It was Thomas a Kempis who said he’d rather experience contrition than know how to define it. It is a sentiment I’m beginning to feel more and more deeply about particularly in relation to the whole question of «Indianness».
There have always been self-appointed experts on the subject, of course. State propaganda, films, television soaps and advertisements have been doling out prescriptions for a long time. To uncritically applaud the country’s nuclear muscle seems to be one way of being Indian. To metamorphose from miniskirts to saris seems to be the popular media’s strategy of shedding Western contamination and becoming the real McCoy Indian woman. Local political parties believe Indianness can be acquired by banning Valentine’s Day and renaming the Prince of Wales Museum the «Chhatrapati Shivaji Maharaj Vastu Sangrahalaya».
Then, of course, there are the myriad provincial strands of the cultural establishment. There are the local «back to our roots» obscurantists who want classical dancers and musicians to be emissaries of a «pure untainted» Indian culture. Or those who believe Indian theatre must draw on traditional indigenous idioms if it is to be meaningful and anchored.

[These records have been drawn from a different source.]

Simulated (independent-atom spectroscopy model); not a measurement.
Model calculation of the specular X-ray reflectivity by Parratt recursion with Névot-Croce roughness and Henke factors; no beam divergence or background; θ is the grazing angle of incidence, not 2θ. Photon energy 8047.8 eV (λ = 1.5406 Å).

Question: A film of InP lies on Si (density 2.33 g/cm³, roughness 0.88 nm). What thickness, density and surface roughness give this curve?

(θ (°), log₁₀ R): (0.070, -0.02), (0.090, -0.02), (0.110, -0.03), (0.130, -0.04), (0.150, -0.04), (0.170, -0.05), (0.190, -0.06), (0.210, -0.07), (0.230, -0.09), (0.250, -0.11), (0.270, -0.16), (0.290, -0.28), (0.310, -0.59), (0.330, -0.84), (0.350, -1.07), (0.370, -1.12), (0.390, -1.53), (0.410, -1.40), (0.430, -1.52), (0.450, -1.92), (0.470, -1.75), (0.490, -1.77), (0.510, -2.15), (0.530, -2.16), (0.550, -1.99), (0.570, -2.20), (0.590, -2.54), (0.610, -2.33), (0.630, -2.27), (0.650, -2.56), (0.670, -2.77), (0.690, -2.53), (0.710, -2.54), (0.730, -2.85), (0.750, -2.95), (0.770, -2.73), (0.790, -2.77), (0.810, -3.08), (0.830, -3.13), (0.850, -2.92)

And finally, there is the nativist litarary bastion. My generation may like to believe that the whole question of English being an Indian language is old hat. We may believe it’s been proved that English is as Indian as cricket or democracy. And yet, the same argument reinvents itself time and again in all sorts of insidious avatars. There’s a virtual knee-jerk reaction to English poetry in India in some circles, for instance, evinced in the impulse to instantly deem it precious, self-conscious, esoteric, navel-gazing – and, of course, nowhere as earthy, throbbing and vital (read «as Indian») as poetry in other Indian languages.
If the Indian writer in English has the local linguistic reactionaries to contend with, she also has to negotiate another brand of ‘Indianness’ expert – a certain species of Western cultural commentator. An Italian friend tells me that an academic journal in Milan recently bemoaned the «new-Victorian» hangover of Indian poetry in English, its inability to come of age, the absence of a strong representative voice (as exemplified by Rushdie in the novel). And just last year, a similar view was endorsed by a reviewer in «Poetry Wales» who lamented the lack of an identifiably «Indian» element in English poetry in India, so unlike the robust patois of Caribbean poetry. These are not isolated instances; they are part of a «not-quite- Indian enough» chorus that has been around quite a long while. The trope of the simpering slavishly mimicking Peter Sellers brand of Western Oriental Gentleman reinvents itself in all these arguments. It will evidently take time for a certain kind of Western reader to accept that «the literatures of the world are not», as Adil Jussawalla puts it (in his introduction to New Writing in India), «colonies in his empire of taste».
I believe it is important to periodically reassert one’s resistance to this quest for the «identifiably Indian» – a quest that tells us more about the seeker than the sought. Underlying it, clearly, is another guise of colonialism, based on the premise that there is a core Indianness that can and should be identified, labelled, itemised and brandished like a visa (to what might seem like Destination Literary Paradise but is actually a literary ghetto). Not so very different, after all, from the fundamentalists back home who are forever devising Procrustean means to arrive at unitary cultural identities.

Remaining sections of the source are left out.